I think a sort of fundamental issue with latex paints is the paint companies aren't really reasonable in managing expectations of the end user. I think ultimately people's expectations in paint come from what oil used to be able to do, that latex just can't really as easily do (things like stains, adhesion, etc.) The problem is, paint companies instead of managing the expectations of latex end users, put marketing in like "paint and primer in one" and "stain blocking power" and that sort of thing. I think latex paints work perfectly adequately in their own lane, so to speak, but it gets hard explaining to non-painters that their trim needs to be sanded, primed, primer sanded, and finally top coated with two coats when oil could have pretty much have been dumped on in one coat with barely/no sanding and looked adequate.

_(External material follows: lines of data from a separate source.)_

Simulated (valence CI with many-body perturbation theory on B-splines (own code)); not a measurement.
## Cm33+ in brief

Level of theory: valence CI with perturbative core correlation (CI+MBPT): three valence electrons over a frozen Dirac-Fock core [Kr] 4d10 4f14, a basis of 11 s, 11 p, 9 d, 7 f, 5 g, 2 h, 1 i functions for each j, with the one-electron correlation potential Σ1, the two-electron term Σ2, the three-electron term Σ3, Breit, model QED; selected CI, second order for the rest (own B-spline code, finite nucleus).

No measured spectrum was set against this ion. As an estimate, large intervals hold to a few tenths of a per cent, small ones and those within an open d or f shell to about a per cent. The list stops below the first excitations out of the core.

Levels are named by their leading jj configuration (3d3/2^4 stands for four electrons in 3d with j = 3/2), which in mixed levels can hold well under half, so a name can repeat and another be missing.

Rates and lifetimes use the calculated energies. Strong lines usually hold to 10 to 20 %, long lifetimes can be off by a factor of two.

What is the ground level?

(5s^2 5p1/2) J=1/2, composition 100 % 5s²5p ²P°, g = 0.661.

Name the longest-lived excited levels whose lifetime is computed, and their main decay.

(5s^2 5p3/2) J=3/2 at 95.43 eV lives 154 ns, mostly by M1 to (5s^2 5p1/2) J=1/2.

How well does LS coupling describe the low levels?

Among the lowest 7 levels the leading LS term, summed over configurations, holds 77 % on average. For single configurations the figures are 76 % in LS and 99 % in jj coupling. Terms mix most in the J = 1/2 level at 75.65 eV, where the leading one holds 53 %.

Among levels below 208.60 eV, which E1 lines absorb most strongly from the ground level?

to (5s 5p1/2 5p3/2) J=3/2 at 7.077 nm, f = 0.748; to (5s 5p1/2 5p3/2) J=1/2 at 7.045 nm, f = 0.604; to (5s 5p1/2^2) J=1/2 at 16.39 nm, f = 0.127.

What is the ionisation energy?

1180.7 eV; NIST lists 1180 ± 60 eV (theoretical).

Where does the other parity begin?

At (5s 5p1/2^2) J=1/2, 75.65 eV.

So with latex, it leads to a lot of just vandalized/ruined sort of stuff, of gummy rentals with 50 layers of droopy peeling runny latex paint on their doors and trim nobody the wiser, just assuming that's how paint is.
Very well said. Think about this concept? We have a gallon of paint, we add half a gallon of primer? What happens. The paint appears blotchy after curing and the surface is very tacky to touch. Paint has the function of protection and appearance, primer is designed to block stains, act as a tie coat between coats, reinforce minimized or questionable surfaces. But wait, DIY and Homeowners need a label where they can get away with one coat and claim the surface was primed and finished. They just eliminated an entire step in the painting process and claim it is valuable because they said so. Sell a lot more paint to lazy individuals and slick contractors who can minimize the labor and material cost of painting. Who wins??? No one.

I did the experiment back in the 1990's, one coat of a premium paint versus 2 coats of the cheapest paint, Just guess who won. Moisture, sunlight and dirt accumulation always overcome the quality of the coating. I have inspected complaints on residences for over 30 years, High moisture designed with trees adding to the dirt accumulation leads to a miserable appearance with the paint job. Stretch the top coat to a covert rate of over 800 square feet per gallon with a .310 tip and the end user has a 2 year life span on his paint job. $5000 versus 2800? Whats the difference.

In the 1970's and early 80's I quit my paint career to work for a company called General Motors. I'm sure few of you remember the paint jobs on a chevy where the quarter panels were peeling after 2 or 3 years. My Step Dad drove a Mercedes and Volkswagons. They received 30 or 40 coats of paint. Whose paint endured the test of time? Look at a late model vehicle nowadays. Some manufacturers look brand new after 5 or 6 years, the other need a complete repaint. Mil build is absolutely necessary or essential to a long paint life. At least the major consideration. Because a manufacturer puts claims and implied warranties on their products doesn't make it so. 25 and 50 year warranties have been printed on tubes of caulk for over 40 years. I have yet to see a claim paid on caulk failure?? Let me know if you have?